On 11/06, Willem de Bruijn wrote:
I think my other issue with MSG_SOCK_DEVMEM being on recvmsg is that it somehow implies that I have an option of passing or not passing it for an individual system call. If we know that we're going to use dmabuf with the socket, maybe we should move this flag to the socket() syscall?
fd = socket(AF_INET6, SOCK_STREAM, SOCK_DEVMEM);
?
I think it should then be a setsockopt called before any data is exchanged, with no change of modifying mode later. We generally use setsockopts for the mode of a socket. This use of the protocol field in socket() for setting a mode would be novel. Also, it might miss passively opened connections, or be overly restrictive: one approach for all accepted child sockets.
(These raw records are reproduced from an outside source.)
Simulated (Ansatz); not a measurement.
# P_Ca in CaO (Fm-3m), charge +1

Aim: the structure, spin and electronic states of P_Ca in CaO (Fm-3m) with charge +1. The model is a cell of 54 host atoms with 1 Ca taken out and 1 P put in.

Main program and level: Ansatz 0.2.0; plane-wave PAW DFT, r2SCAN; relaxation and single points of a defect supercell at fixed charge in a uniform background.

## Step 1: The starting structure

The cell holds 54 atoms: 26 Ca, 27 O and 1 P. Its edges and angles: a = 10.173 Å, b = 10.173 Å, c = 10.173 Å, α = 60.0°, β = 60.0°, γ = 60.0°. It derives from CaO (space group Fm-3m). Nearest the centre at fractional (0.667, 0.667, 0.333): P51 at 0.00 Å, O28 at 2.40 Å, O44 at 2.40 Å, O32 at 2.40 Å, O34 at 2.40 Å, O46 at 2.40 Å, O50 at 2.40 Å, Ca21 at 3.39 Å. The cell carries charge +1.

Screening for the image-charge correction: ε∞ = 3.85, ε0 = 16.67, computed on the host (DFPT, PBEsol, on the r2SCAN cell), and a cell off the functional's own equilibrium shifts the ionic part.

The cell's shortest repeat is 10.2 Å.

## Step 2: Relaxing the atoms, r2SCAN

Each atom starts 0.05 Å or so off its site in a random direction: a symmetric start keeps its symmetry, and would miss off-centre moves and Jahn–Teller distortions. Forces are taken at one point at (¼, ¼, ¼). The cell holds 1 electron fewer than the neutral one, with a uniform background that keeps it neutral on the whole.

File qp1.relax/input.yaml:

I was thinking this is similar to SOCK_CLOEXEC or SOCK_NONBLOCK? There are plenty of bits we can grab. But setsockopt works as well!
To follow up: if we have this flag on a socket, not on a per-message basis, can we also use recvmsg for the recycling part maybe?
while (true) { memset(msg, 0, ...);
/* receive the tokens */ ret = recvmsg(fd, &msg, 0); /* recycle the tokens from the above recvmsg() */ ret = recvmsg(fd, &msg, MSG_RECYCLE);
}
recvmsg + MSG_RECYCLE can parse the same format that regular recvmsg exports (SO_DEVMEM_OFFSET) and we can also add extra cmsg option to recycle a range.
Will this be more straightforward than a setsockopt(SO_DEVMEM_DONTNEED)? Or is it more confusing?
It would have to be sendmsg, as recvmsg is a copy_to_user operation.
I am not aware of any precedent in multiplexing the data stream and a control operation stream in this manner. It would also require adding a branch in the sendmsg hot path.
Is it too much plumbing to copy_from_user msg_control deep in recvmsg stack where we need it? Mixing in sendmsg is indeed ugly :-(
Regarding hot patch: aren't we already doing copy_to_user for the tokens in this hot path, so having one extra condition shouldn't hurt too much?
The memory is associated with the socket, freed when the socket is closed as well as on SO_DEVMEM_DONTNEED. Fundamentally it is a socket state operation, for which setsockopt is the socket interface.
Is your request purely a dislike, or is there some technical concern with BPF and setsockopt?
It's mostly because I've been bitten too much by custom socket options that are not really on/off/update-value operations:
29ebbba7d461 - bpf: Don't EFAULT for {g,s}setsockopt with wrong optlen 00e74ae08638 - bpf: Don't EFAULT for getsockopt with optval=NULL 9cacf81f8161 - bpf: Remove extra lock_sock for TCP_ZEROCOPY_RECEIVE d8fe449a9c51 - bpf: Don't return EINVAL from {get,set}sockopt when optlen > PAGE_SIZE
I do agree that this particular case of SO_DEVMEM_DONTNEED seems ok, but things tend to evolve and change.